It’s especially disappointing, then, that the core gameplay can’t quite compensate. Certainly not for lack of trying–Hades II’s weapons are all admirably cerebral, placing a greater emphasis on positioning and multitasking than anything in the original (with the possible exception of the railgun Exagryph, which also happens to be the only one I hardly ever touched). The dual wands, for instance, are designed around constant, careful projectile management, while the axe hits slowly enough that a single improperly-spaced attack, especially in the more unforgiving later zones, can put you at an enormous disadvantage.
I understand and appreciate the effort to mechanically differentiate Melinoë from Hades protagonist Zagreus, to make her feel less like an in-your-face rushdown beast and more like a prudent tactician. But–and I know how vague and unquantifiable this sounds–the game isn’t as satisfying to play. Supergiant’s combat design has always been fairly straightforward, and that’s fine, because whatever it lacks in raw complexity it more than makes up for with intuitive, thrilling buttons; those buttons are just a bit more limp here, the game’s ambition again chafing against its uncertainty over what to do with it.
Carried over more directly from the first game is an emphasis–even greater, this time around–on character dynamics and interactions. Melinoë, like Zagreus, is booted back to a central hub after failing a run, wherein she can chat up a number of friends, family members, and frenemies before making her next move. Relationships with these characters, and with the Olympians, deepen naturally over time, and can be deepened further by offering them “nectar,” a resource available in either route. Give someone one nectar and they’ll hand you a personalized, equippable item with unique attributes; give them more, and you’ll begin growing closer with them. Very occasionally, that closeness may blossom into intimacy.

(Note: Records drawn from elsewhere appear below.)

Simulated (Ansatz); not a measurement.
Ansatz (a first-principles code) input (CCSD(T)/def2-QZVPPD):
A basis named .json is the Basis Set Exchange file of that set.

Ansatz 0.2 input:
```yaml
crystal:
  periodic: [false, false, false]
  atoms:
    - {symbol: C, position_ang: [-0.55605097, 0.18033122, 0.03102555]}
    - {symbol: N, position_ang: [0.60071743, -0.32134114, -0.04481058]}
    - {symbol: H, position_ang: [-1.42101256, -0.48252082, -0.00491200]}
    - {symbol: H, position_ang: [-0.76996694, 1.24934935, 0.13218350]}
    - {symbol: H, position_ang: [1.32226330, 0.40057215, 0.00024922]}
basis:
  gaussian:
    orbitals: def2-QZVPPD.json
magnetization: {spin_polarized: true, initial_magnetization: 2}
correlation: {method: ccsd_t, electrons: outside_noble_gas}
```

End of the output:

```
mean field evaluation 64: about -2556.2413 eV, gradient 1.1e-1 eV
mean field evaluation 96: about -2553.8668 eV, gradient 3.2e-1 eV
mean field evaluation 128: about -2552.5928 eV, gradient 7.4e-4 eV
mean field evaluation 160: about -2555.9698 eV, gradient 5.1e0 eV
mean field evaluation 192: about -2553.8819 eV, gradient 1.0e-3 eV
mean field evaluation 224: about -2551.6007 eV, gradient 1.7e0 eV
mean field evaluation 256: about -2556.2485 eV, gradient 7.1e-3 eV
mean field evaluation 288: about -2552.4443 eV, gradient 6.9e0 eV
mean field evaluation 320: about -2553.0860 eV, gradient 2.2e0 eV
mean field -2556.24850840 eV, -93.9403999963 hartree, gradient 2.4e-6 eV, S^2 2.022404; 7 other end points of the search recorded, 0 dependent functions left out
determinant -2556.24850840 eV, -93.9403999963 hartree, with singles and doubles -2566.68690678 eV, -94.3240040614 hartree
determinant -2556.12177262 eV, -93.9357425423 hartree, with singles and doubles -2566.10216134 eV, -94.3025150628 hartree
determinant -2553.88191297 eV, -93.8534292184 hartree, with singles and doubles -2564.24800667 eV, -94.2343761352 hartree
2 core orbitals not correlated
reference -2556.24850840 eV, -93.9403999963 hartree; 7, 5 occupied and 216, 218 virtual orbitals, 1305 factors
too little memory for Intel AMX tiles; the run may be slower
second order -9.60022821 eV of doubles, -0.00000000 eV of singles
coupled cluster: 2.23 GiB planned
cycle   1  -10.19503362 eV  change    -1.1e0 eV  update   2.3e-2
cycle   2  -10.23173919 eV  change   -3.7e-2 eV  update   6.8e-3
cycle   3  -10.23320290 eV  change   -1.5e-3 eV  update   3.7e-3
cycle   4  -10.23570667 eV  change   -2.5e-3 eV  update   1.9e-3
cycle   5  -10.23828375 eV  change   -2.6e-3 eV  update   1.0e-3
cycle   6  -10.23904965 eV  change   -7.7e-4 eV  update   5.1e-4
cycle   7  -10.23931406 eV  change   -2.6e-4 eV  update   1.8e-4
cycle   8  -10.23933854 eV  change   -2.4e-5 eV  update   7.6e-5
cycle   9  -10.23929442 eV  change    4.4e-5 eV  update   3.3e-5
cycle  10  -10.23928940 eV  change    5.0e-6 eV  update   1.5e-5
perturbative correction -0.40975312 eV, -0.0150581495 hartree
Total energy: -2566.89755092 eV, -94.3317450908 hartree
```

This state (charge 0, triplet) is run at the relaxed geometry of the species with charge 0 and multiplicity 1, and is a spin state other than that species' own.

The stories and characters in these games do basically nothing for me. I was probably willing to be a bit kinder toward Hades because it was a new, shiny thing with novel ideas about how to structure a video game narrative, but outside of some exciting beats and the occasional funny joke, Hades II had my eyes glazing over. This is uninspired fanfiction by nature and in execution, a sanded-down and self-serious reinterpretation of Greek mythology that warps its figures into cuddly, quippy dating sim archetypes. I’m by no means fundamentally opposed to any work of fiction that wants to riff on those myths (though I’m getting a kick out of imagining how much the Hades games would piss off my high school Latin teacher). I only take issue with Hades II’s irritatingly focus-tested writing, which comes off as little more than red meat for fan engagement; directly downstream from this is the game’s dorky faux-eroticism, presupposing the sexual appeal of its characters and then refusing to actually let them do anything sexy. It’s hard to care about cleavage when everyone talks like a gifset.
Let’s all be adults about this: I have not “finished” Hades II. I’ve completed a few runs and played several dozens more, though one of the game’s biggest draws is that a successful run is merely another plot point; the story and gameplay both continue evolving long after. I’m willing to accept that there could be an eventual moment, which I have yet to reach, where a new upgrade makes the weapons as engaging as those in the original’s arsenal, or where the writing takes an unexpected turn for the better, or where the resource management evens out into something more relaxed and coherent. I’m also willing to accept the game’s foibles even if they remain uncorrected, because I’ve had, more or less, a great time with it. Supergiant’s core design philosophy is still kinetic enough to cut through the noise, and unpredictable enough that I want to see where it goes. This is still Hades we’re talking about, II or otherwise.